In Python 3, there is no xrange, but the range function behaves like xrange in Python 2. If you want to write code that will run on both Python 2 and Python 3, you should use range().

Is Xrange the same as range Python?

For the most part, xrange and range are the exact same in terms of functionality. They both provide a way to generate a list of integers for you to use, however you please. The only difference is that range returns a Python list object and xrange returns an xrange object.

What is the difference between Range () and Xrange () in Python 2?

In Python 2. range() creates a list, so if you do range(1, 10000000) it creates a list in memory with 9999999 elements. This will become an expensive operation on very large ranges. xrange() is a sequence object that evaluates lazily.


Some performance measurements, using timeit instead of trying to do it manually with time.

First, Apple 2.7.2 64-bit:

In [37]: %timeit collections.deque((x for x in xrange(10000000) if x%4 == 0), maxlen=0)
1 loops, best of 3: 1.05 s per loop

Now, python.org 3.3.0 64-bit:

In [83]: %timeit collections.deque((x for x in range(10000000) if x%4 == 0), maxlen=0)
1 loops, best of 3: 1.32 s per loop

In [84]: %timeit collections.deque((x for x in xrange(10000000) if x%4 == 0), maxlen=0)
1 loops, best of 3: 1.31 s per loop

In [85]: %timeit collections.deque((x for x in iter(range(10000000)) if x%4 == 0), maxlen=0) 
1 loops, best of 3: 1.33 s per loop

Apparently, 3.x range really is a bit slower than 2.x xrange. And the OP's xrange function has nothing to do with it. (Not surprising, as a one-time call to the __iter__ slot isn't likely to be visible among 10000000 calls to whatever happens in the loop, but someone brought it up as a possibility.)
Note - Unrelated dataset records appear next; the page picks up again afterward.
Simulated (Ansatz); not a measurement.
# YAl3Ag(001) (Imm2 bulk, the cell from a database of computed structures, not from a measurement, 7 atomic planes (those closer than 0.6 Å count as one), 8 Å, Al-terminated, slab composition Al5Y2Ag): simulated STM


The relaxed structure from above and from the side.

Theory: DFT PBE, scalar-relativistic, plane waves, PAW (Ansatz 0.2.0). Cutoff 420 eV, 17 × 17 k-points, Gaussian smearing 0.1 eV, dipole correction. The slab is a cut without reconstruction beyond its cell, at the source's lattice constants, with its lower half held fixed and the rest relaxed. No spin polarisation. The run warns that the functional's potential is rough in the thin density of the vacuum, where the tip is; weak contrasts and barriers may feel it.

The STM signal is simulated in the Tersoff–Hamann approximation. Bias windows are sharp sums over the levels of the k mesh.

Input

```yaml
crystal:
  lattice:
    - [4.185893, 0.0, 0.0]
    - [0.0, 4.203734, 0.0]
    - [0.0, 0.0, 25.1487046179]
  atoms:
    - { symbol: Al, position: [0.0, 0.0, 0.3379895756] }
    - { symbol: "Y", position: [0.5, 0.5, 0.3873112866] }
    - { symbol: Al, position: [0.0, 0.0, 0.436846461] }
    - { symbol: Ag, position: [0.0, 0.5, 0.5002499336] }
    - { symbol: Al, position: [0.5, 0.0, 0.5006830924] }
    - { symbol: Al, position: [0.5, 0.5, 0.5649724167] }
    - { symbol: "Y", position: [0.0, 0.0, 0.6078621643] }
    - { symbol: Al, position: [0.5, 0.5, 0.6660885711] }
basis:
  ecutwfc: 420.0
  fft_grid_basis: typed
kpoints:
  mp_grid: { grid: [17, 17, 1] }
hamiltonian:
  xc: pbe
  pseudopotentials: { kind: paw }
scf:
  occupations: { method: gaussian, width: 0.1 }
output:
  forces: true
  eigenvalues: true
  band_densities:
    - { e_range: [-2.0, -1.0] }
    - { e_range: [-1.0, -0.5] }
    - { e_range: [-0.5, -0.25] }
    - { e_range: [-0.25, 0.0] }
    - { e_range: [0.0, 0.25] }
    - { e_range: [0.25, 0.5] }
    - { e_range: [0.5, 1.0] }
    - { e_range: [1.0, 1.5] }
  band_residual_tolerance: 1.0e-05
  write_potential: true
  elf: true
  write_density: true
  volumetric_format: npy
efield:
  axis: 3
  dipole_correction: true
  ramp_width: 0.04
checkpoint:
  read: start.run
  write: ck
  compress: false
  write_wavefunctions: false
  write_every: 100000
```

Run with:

But it's only 30% slower. How did the OP get 2x as slow? Well, if I repeat the same tests with 32-bit Python, I get 1.58 vs. 3.12. So my guess is that this is yet another of those cases where 3.x has been optimized for 64-bit performance in ways that hurt 32-bit.

But does it really matter? Check this out, with 3.3.0 64-bit again:

In [86]: %timeit [x for x in range(10000000) if x%4 == 0]
1 loops, best of 3: 3.65 s per loop

So, building the list takes more than twice as long than the entire iteration.

And as for "consumes much more resources than Python 2.6+", from my tests, it looks like a 3.x range is exactly the same size as a 2.x xrange—and, even if it were 10x as big, building the unnecessary list is still about 10000000x more of a problem than anything the range iteration could possibly do.

And what about an explicit for loop instead of the C loop inside deque?

In [87]: def consume(x):
   ....:     for i in x:
   ....:         pass
In [88]: %timeit consume(x for x in range(10000000) if x%4 == 0)
1 loops, best of 3: 1.85 s per loop

So, almost as much time wasted in the for statement as in the actual work of iterating the range.

If you're worried about optimizing the iteration of a range object, you're probably looking in the wrong place.


Meanwhile, you keep asking why xrange was removed, no matter how many times people tell you the same thing, but I'll repeat it again: It was not removed: it was renamed to range, and the 2.x range is what was removed.

Here's some proof that the 3.3 range object is a direct descendant of the 2.x xrange object (and not of the 2.x range function): the source to 3.3 range and 2.7 xrange. You can even see the change history (linked to, I believe, the change that replaced the last instance of the string "xrange" anywhere in the file).

So, why is it slower?

Well, for one, they've added a lot of new features. For another, they've done all kinds of changes all over the place (especially inside iteration) that have minor side effects. And there'd been a lot of work to dramatically optimize various important cases, even if it sometimes slightly pessimizes less important cases. Add this all up, and I'm not surprised that iterating a range as fast as possible is now a bit slower. It's one of those less-important cases that nobody would ever care enough to focus on. No one is likely to ever have a real-life use case where this performance difference is the hotspot in their code.


Python3's range is Python2's xrange. There's no need to wrap an iter around it. To get an actual list in Python3, you need to use list(range(...))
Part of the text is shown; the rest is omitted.